Testimony Before the Nebraska Retirement Systems Committee on Legislative Bill 586.
Chairman Kolterman, members of the committee, thank you for the opportunity to offer a brief technical assessment of Legislative Bill (LB) 586 and the implications of deploying stress testing to monitor the resiliency of public pension systems.
My name is Steven Gassenberger and I serve as a policy analyst with the Pension Integrity Project at Reason Foundation. We are a national 501(c)(3) libertarian think tank that offers pro-bono technical assistance and policy research to public officials and other stakeholders to help design and implement policy solutions aimed at improving public pension plan resiliency, promoting retirement security for public employees, and lowering long-term financial risks to taxpayers.

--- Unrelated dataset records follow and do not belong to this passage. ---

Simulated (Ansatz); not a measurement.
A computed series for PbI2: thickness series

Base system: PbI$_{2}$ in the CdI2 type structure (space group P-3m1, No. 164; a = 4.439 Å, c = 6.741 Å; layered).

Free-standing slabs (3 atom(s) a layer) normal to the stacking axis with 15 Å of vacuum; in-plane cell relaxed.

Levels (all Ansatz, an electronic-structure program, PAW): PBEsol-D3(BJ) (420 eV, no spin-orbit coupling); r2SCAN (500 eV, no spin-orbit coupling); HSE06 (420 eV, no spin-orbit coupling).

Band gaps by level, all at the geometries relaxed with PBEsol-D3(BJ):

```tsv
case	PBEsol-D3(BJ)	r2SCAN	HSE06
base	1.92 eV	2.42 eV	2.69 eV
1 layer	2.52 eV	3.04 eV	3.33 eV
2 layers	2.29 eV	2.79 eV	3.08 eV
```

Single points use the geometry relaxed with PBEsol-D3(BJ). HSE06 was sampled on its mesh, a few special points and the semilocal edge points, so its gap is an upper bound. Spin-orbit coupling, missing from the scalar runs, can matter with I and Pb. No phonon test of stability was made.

LB 586 does not impact the benefit design, funding policy, assumptions, or amortization policy and methods of any pension system. Rather, LB 586 would leverage private sector financial stress testing methods to help policymakers, retirees, and stakeholders understand the financial risks and long-term sustainability of the retirement plans serving municipal workers.
The Pension Integrity Project has for years suggested public pension systems use stress testing to assess their ability to maintain plan solvency through normal market fluctuations and unforeseen “black swan” events. Understanding a public pension plan’s stress points provides an opportunity for managers to implement preventive measures that can either limit the impact of the discovered risks or avoid the negative situation entirely.
Traditionally, reports provided to public pension plan boards and stakeholders give long-term forecasts assuming a year-to-year outcome that exactly matches their assumed long-term investment return, but, as the last two decades would attest, expecting inherently volatile market returns to match assumptions each and every year fails to paint an accurate portrayal of the relationship between the natural volatility of global investment markets and public pension funding.
Instead of showing only those scenarios system managers assume, stress testing explores a range of realistic scenarios to more comprehensively demonstrate what could possibly happen over the next few decades. This allows policymakers to see not only where the system’s financial health is today, or where it is expected to be in 30 years, but how the system would be impacted in times of unforeseen economic volatility.
While actuarial standards of practices and national governmental accounting standards are starting to improve pension risk reporting, policymakers in several states have supplemented pension system risk reporting with additional stress tests.
North Carolina, Virginia, Washington, Hawaii, and several other states have recently adopted similar pension stress testing measures requiring routine risk assessments that hopefully, over time, will prompt much more active discussions related to pension risk management in those states. Risk assessment methods adopted by the Colorado Public Employees’ Retirement Association (PERA), for example, identify funding weaknesses and helped mobilize a robust group of stakeholders dedicated to long-term solvency and resiliency of the state’s public pension system. This mobilization ultimately resulted in Colorado passing comprehensive, bipartisan, and lasting pension reform in 2018.
Like these other states, routinely stress testing public pension systems would unlock the ability to apply uniformed metrics to what is currently a real, but largely unmeasured, challenge for Nebraska’s public pension systems. As written LB 586 would allow policymakers to rely on transparent accounting to spotlight the challenges and risks facing each pension system, ultimately empowering stakeholders in their effort to ensure the long-term resiliency and sustainability of these important public retirement systems.